When looking at loans, you may have a choice of getting a fixed or variable interest rate.

A fixed-rate loan has the same interest rate and monthly payment for the life of the loan. This means your first payment will be the same amount as your last payment.

Businesses often choose loans with fixed interest rates so they can easily budget for the payments. In addition, if interest rates are currently low, a fixed interest loan is a way to lock in that rate for the duration of the loan.

A variable-rate loan may have different payments from one month to the next. If the market fluctuates, the rate you pay could go up or down over the life of the loan.

Variable-rate loans tend to have lower rates than fixed-rate loans at the outset. For a short-term loan, a variable interest rate can end up being a good deal for the borrower. But there is some risk involved, as the rate can increase and you need to be prepared to make that higher monthly payment.

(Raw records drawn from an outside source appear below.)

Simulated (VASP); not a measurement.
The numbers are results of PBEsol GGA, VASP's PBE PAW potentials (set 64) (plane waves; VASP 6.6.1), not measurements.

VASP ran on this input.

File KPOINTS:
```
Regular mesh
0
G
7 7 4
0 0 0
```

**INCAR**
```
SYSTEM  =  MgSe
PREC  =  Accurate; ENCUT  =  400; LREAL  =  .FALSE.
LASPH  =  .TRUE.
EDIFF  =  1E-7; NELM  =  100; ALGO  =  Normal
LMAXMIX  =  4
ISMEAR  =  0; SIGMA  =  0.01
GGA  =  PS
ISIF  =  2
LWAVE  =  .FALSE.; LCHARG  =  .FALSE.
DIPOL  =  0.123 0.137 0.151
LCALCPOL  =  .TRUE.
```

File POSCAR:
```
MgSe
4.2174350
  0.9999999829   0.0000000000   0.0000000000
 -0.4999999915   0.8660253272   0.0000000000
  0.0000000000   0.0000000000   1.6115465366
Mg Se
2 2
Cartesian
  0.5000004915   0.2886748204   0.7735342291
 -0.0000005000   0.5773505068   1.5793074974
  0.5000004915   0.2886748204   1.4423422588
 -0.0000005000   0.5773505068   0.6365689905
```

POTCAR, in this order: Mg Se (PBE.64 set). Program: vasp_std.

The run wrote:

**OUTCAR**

Pros and Cons of Variable-Rate Business Loans

Pros of Variable-Rate Business Loans Cons of Variable-Rate Business Loans
May start with a lower interest rate than a fixed-rate loan Loan repayments increase when interest rates rise
When rates go down, so do your monthly payments You won’t know the total cost of the loan until it’s paid off
Total cost of the loan could end up being less than a fixed-rate loan If rates rise quickly, loan may become more expensive than a fixed-rate loan

Pros and Cons of Fixed-Rate Business Loans

Pros of Fixed-Rate Business Loans Cons of Fixed-Rate Business Loans
Fixed monthly payments May come with a higher interest rate than a variable-rate loan
Borrowers are protected against rising interest rates If rates go down, you won’t benefit unless you refinance
You know the total cost of the loan from the very beginning May not be ideal for short-term business loans

Recommended: A Guide to SBA Loans

How To Compare Business Loan Rates

When comparing small business loans, you’ll want to look at more than just the interest rate. In fact, when lenders advertise only a monthly interest rate, it can be deceiving.

A monthly interest rate is simply how much interest you would be charged in one month. It doesn’t include any other charges associated with the loan, which may include one-time charges like origination and application fees, or recurring fees like a monthly service charge.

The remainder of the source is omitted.